In Defense of Melissa Click
By John K. Wilson
The firing of Communications professor Melissa Click by the University of Missouri has been one of the most prominent cases of academic freedom this year. On Jan. 25, interim Chancellor Hank Foley said the university would "allow due process to play out." That position lasted exactly two days, when the Board of Curators ignored the detailed campus procedures it had approved for removing a professor, and decided to suspend Click on Jan. 27, and then fired her by a 4-2 vote on Feb. 24 after 117 Republican legislators had demanded her dismissal.
The AAUP asked Missouri to end the suspension of Click without due process, and questioned her dismissal. Board Chair Pamela Henrickson (who voted against dismissal) wrote a 10-page letter explaining the Board's reasoning. Claiming "This was not a case about Dr. Click's academic freedom," Henrickson wrote, "The Board supports the normative practice and has no contrary pattern of acting on its own in such matters - indeed, it has not done so in any other case within active memory."
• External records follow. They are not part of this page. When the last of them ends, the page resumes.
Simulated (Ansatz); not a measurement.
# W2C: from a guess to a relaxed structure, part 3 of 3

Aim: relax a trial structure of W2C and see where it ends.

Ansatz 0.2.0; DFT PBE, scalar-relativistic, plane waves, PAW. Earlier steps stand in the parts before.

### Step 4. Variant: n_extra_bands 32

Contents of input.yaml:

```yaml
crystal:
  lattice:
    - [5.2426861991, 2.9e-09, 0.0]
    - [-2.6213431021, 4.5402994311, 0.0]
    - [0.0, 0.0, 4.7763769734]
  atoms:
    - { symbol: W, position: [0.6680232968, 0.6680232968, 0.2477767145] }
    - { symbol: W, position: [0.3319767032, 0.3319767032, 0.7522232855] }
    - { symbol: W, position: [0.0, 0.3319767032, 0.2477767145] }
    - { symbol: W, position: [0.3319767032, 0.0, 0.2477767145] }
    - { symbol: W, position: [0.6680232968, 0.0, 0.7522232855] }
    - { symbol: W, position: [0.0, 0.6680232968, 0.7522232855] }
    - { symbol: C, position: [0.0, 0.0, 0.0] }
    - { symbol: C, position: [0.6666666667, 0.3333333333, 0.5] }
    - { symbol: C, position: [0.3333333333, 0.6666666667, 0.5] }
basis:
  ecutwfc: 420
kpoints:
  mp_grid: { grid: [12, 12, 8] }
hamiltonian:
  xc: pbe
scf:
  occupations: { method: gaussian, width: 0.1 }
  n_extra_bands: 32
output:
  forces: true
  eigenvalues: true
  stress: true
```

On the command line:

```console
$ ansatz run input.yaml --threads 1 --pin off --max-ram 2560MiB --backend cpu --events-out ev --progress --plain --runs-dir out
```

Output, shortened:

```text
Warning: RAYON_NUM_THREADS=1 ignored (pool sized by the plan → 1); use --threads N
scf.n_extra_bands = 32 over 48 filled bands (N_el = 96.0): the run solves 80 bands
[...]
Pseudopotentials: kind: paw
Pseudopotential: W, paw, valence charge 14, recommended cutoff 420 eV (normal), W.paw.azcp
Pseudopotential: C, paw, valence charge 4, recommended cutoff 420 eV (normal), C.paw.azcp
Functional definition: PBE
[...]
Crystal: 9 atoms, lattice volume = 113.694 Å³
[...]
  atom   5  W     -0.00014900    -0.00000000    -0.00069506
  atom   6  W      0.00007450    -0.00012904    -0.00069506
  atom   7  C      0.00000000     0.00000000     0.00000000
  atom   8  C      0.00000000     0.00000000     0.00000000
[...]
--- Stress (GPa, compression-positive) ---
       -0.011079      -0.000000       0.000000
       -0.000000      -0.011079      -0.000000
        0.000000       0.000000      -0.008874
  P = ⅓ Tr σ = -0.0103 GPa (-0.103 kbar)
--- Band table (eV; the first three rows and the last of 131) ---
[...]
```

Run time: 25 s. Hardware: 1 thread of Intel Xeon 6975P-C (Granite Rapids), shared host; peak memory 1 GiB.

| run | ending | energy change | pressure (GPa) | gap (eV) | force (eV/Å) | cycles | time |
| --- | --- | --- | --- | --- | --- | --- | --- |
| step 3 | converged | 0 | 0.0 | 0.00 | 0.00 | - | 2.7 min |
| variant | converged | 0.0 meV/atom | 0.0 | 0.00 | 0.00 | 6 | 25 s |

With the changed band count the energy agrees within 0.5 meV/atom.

This is a very strange justification for violating due process: We've never done it before, and won't do it again, but it was okay for us to do it one time.
According to the Board, "this case was uniquely challenging. Dr. Click's conduct had been well known for many weeks and was sufficiently egregious that it led to a criminal charge for assault against a student." And they added, "It was only after there had been a failure of any other process to address the seriousness of Dr. Click's conduct that the matter rose to a level where the University's commitment to its educational standards was in serious question and the Board felt compelled to act on its own. At that point, engaging any other process would have allowed those questions to linger for such a time that in the Board's view the effects on the University's educational environment would have been caustic."
In essence, they are admitting that Click's criminal charge (which was quickly dropped) caused negative publicity for the university. There was never a "failure of any other process" because no other process had been started. But they were "compelled" to act because any other process would take too long and allow questions to "linger," which would have a "caustic" effect on the "educational environment." Why was a rush to dismissal so essential that due process had to be ignored?
The "caustic" rationale makes very little sense. How could Click have a "caustic" effect on the educational atmosphere if she was already suspended?
The "caustic" standard appears nowhere in any University of Missouri policy, and such a vague standard would allow the dismissal of virtually any professor or student merely for being controversial.
The justification for firing Click lacks any substance. The Board declares that she was fired because of her "call for physical intimidation or violence."
Let's be clear here. The Board is admitting that Click did not commit violence, and that jostling a student's camera was not an act of violence and did not justify her dismissal. Instead, it is claiming that Click's statement, "Hey, who wants to help me get this reporter out of here? I need some muscle over here," was a call for violence.
This is plainly untrue. No one can seriously imagine that Click was demanding that people beat up a photographer. Instead, her call for "muscle" was no different from calling for "security" to help protect a space. The fact that Click was mistaken in her decision does not turn the reasonable call for muscle into a call for violence.
The Board confesses that very fact, because it admits that Click's real crime was that her call for muscle "risked instigating violence." In other words, the call for "muscle" was not itself a call for violence, but instead might cause the muscled people she summoned to "instigate violence." But there was no such violence, and no reasonable expectation that calling for security will cause violence.
Imagine if Click had taken the other side of this dispute, and she had defended the right of photographers to take pictures of the protest camp, and in the chaos had jostled one person and called for "muscle" to help protect the photographers, and then quickly apologized.
No one can seriously imagine she would have been prosecuted or punished, let alone fired, for those actions. It was not her actions, but the side she took, the side of the protesters, that offended legislators and led to her dismissal.
The Board claims that it dismissed Click in "a fundamentally fair manner" by investigating her and holding a hearing. But how could it be fundamentally fair if the whole reason for refusing to follow normal procedures was in order to punish Click more quickly?
The Board had pre-determined that she needed to be punished faster than existing procedures would allow, and so their inevitable conclusion was that she deserved to be punished. Click was then forced to appeal to the very same body which had just concluded that she must be fired. That's not a fundamentally fair process. As Click herself noted, "the Board of Curators, under pressure from a state legislature holding MU's annual budget hostage, has refused to follow those procedures."
I can understand why (although I strongly disagree) some people think that Click's actions should result in her firing.
But there is no rational defense for the manner in which Click has been fired by the Board of Curators: It is a violation of basic standards of due process, campus policies, and academic freedom.
If you support this dismissal of Click, you believe in giving trustees the power to fire any professor, and to expel any student, they deem "caustic" to their interests.